19 August 2002

12. - 19 AUG: Vientiane to Luang Prabang

Wake up early for a walk around the capital town, nothing much really to write home about. Amazing to see rich Thailand across the river from Vientiane. Breakfast at Scandinavian Bakery near the waterfront. Sweden has been a long time friend and donor to Laos, maybe this is why? Or perhaps there are enough Swedish NGOs here that some entrepreneurial local decided to make money catering for them? After cappuccino and croissant we are off to the airport...

18 August 2002

11. - 18 AUG: Pakse to Vientiane

Early rise and uneventful flight to Vientiane, the rather plain looking capital. We check in our hotel and take a walk around the city. A wine shop just a couple of doors from my hotel is perhaps one of the single most surprising sites in Laos. It is a gently air-conditioned, softly lit shop, with a very pretty multilingual Lao lady working at the counter and eager to step up and explain the most detailed nuances about French wines. In a way this shop is a cultural shock, given the context in which it is located. However, come to think of it, it is a shock only inasmuch as I assume that in poor Laos there would be no chance of finding a good shop with excellent wines. Worse, if I subconsciously assumed that no one could possible want this expensive wine in a 300-dollar-a-year salary population. In fact, it should be quite normal for a capital city, albeit of a small country, to have at least one good wine shop, should it not? Not everyone in a poor if the country is poor, of course, and in a capital city there are the embassies, foreign visitors, etc. all of whom can afford expensive wines and as far as the the Lao state is concerned this activity of course generates a revenue in the form of income and excise taxes from the sales, plus a few jobs in commerce, distribution, etc.

17 August 2002

10. - 17 AUG: Muang Khong to Pakse

Pakse is really nothing to write home about, but an unavoidable hub to get to Northern Laos. One afternoon Renata and I were walking around looking for an internet café withouth much success, when we walked by the main temple. We went in and see that all is quiet but something is in the making, the young monks and novices are scurrying to and from in the courtyard, and after a few minutes a gong goes off. I ran to the guesthouse, only a few hundred meters away, and I was soon back with my personal photographic arsenal.

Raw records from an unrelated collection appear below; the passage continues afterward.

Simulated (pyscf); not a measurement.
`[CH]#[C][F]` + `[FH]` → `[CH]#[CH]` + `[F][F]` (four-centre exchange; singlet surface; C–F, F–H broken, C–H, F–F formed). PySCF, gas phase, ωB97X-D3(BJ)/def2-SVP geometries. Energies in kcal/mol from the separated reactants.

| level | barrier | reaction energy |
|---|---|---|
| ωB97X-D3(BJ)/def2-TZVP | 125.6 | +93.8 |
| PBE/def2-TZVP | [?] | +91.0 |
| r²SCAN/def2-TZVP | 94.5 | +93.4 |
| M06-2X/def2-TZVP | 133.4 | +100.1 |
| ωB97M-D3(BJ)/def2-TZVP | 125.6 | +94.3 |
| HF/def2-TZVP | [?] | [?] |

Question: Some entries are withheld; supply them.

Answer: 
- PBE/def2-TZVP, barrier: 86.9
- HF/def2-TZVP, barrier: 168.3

By this time all monks were assembled for the evening prayers and as soon as everyone was seated they began their cavernous deep singing of Buddhist mantras. It’s a moving atmosphere...

16 August 2002

MAP of Laos

9. - 16 AUG: Border crossing into Laos, dolphins, Dong Khong

The last leg of the Mekong ride in Cambodia is the most difficult and adventurous. There is no scheduled public service from Stung Treng to the border with Laos, just after Kaoh Nang island. In fact, until very recently this border post was not officially open at all except to Lao and Cambodian nationals, though stories abound that anyone willing to fork out the necessary tips would be let through.

15 August 2002

8. - 15 AUG: Sambok monastery, and from Kratie to Stung Treng

Early in the morning we try and visit the Sombok monastery, the main cultural interest in Kratie, but it is about 10 kilometers out of town and in this rainy season it may be risky to get there – the Mekong is near its high-level mark, and the white-board which is updated daily near the gas station does not indicate any improvement for the next day or two. No choice, it's now or never, off we go...

14 August 2002

7. - 14 AUG: From Phnom Penh to Sambok, near Kratie

Sailing upstream

Again we are up at the crack of dawn. At the capital’s boat jetty, a few peddlers offer drinks and snacks. One, improbably, has a single copy of the International Herald Tribune for sale, the first international newspaper from any country I see in Cambodia. It comes from their Bangkok printing press and is two days old, but I am hungry for international news and do not hesitate to grab it at once. The presence of the Western printed press in Cambodia vaguely reminds me of the good old Soviet times, when everything was censored but I could, occasionally, buy newspapers from imperialist countries at the newsstands of international hotels in Moscow. The Soviet regime could tolerate that: few of its citizens would ever have a chance to access and read the subversive stuff – they could not even easily walk into the lobby of these hotels – and at least some of the Westerners in the Hotels would believe and go home telling that censorship in the USSR was not that strict after all. Anyway, there was the language barrier that would work as a further filter.

13 August 2002

6. - 13 AUG: Phnom Penh prison, killing fields, shooting range, massage at the restaurant and dancing!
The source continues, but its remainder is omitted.